Apart from this bad feeling, I’m a little anxious about the sort of work I’ve been assigned in these last two days. As of now, I’ve been asked to conduct 4 separate English clubs, three within TPU and one in TGU. On top of that, both universities want separate monthly presentations. One department of TPU (they divide my total number of working as sparsely as they can amongst every conceivable department of this polytechnic university) wants me to teach one class per week, each time with a different group of students, each time at a different location, and each time at a different time. That is going to be a real pain. On top of that, some of what they want me to do is to just read business and technological texts for the students, because they have few opportunities to hear native speakers. Business and technological English are not exactly my cup of tea, and I really feel like, as a recent graduate of literary and philological programs, I have more to offer than the ability to read. Maybe I can just make some recordings of myself and drop off CD. I had been looking forward to my classes at IMOYAK, which I had convinced myself was the most straightforwardly philological department of the polytechnic university. It turns out that most of the classes they want me to teach there are simultaneous translations classes. This means I read a text while Russian students try to translate what I’m saying and their professors correct them. Not exactly fulfilling work. All in all, I am feeling like I have more to offer than tales from my college days and the ability to read English aloud. I’ll give these classes a shot, but I’m a little disappointed.

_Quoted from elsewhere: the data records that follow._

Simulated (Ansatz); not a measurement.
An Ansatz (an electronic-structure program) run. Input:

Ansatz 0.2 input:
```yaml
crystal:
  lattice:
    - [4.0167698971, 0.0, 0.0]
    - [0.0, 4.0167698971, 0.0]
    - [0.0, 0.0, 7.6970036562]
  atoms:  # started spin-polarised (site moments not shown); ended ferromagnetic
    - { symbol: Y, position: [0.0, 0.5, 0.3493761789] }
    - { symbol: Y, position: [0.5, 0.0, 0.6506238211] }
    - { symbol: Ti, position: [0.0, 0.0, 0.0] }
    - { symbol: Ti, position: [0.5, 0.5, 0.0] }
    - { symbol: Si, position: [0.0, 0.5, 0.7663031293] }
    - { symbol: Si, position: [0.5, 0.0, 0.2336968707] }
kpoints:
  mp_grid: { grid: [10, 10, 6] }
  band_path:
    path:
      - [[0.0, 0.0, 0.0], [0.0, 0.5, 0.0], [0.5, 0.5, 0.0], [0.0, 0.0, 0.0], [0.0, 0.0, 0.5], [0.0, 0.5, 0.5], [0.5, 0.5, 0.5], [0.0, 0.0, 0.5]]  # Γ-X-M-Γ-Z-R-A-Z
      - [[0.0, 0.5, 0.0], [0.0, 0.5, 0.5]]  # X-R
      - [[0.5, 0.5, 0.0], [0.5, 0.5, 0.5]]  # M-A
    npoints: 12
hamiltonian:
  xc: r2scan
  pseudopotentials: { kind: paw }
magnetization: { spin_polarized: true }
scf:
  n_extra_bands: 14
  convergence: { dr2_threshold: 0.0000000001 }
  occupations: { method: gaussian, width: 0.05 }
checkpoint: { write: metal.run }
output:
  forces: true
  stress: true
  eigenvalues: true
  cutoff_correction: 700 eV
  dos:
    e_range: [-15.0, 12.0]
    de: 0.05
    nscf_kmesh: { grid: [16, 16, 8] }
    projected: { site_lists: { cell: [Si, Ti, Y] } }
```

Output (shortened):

Okay, I’ll tell you a bit about my apartment, but this entry’s already 3-pages long, single-spaced. So I decided to move in an apartment downtown with a friend from the dorm. He’s from Belgium, but he has a conspicuously Russian name: Dmitrii Voronov. Anyway, we’re renting the place through my friend at the American center, and so we avoided paying an agency. It’s also been great, because this woman already treats me like a son and wants to be sure that we’re nice and comfortable in the apartment. Th apartment would have been too expensive had I not found a roommate, but now it’s quite affordable by American standards. By Russian standards, it’s unheard of that I should have my own apartment, and I’ve heard an earful from about 5 of the employees from the dorm and a few others, about how what I’m paying is more than their monthly salary. It is true, and I feel a little guilty about it, but I’ve decided that it’s worth it to have a more normal, human existence. I want to live here, to have neighbors who aren’t students, to be able to invite people over, to see what real Russian life is like. I realize that real Russian life for a young person does not involve an apartment, but I’ll just pretend that I live with my parents, and that they’re never home. When I’m in the dorm I can’t help but flash back to my college existence, which was nice, but in a way, not the real world. It’s hard to explain. Anyway, I moved. I signed an agreement in technical Russian that I did not understand, by candlelight, in my own, freezing-cold apartment.

What was that last bit you say? Yes, I moved in and the electricity went out. It flickered on and off all day, and then gave out for the night. My landlady and her son came to fix it to no avail. The city hasn’t turned the heating on yet, and so we couldn’t use our freestanding heaters. It was cold. At that moment, signing the incomprehensible contract with the aid of a candle, I had moment of doubt. I had a day-long series of doubts. These were resolved only when my landlady’s mother came over while I was at the university. This aged, venerable Russian babushka instantly figured out the problem and fixed it. She then waited around in my apartment all day for me to come back so she could tell me. What a woman! Pyotr got scolded for being a man and not knowing how to do it.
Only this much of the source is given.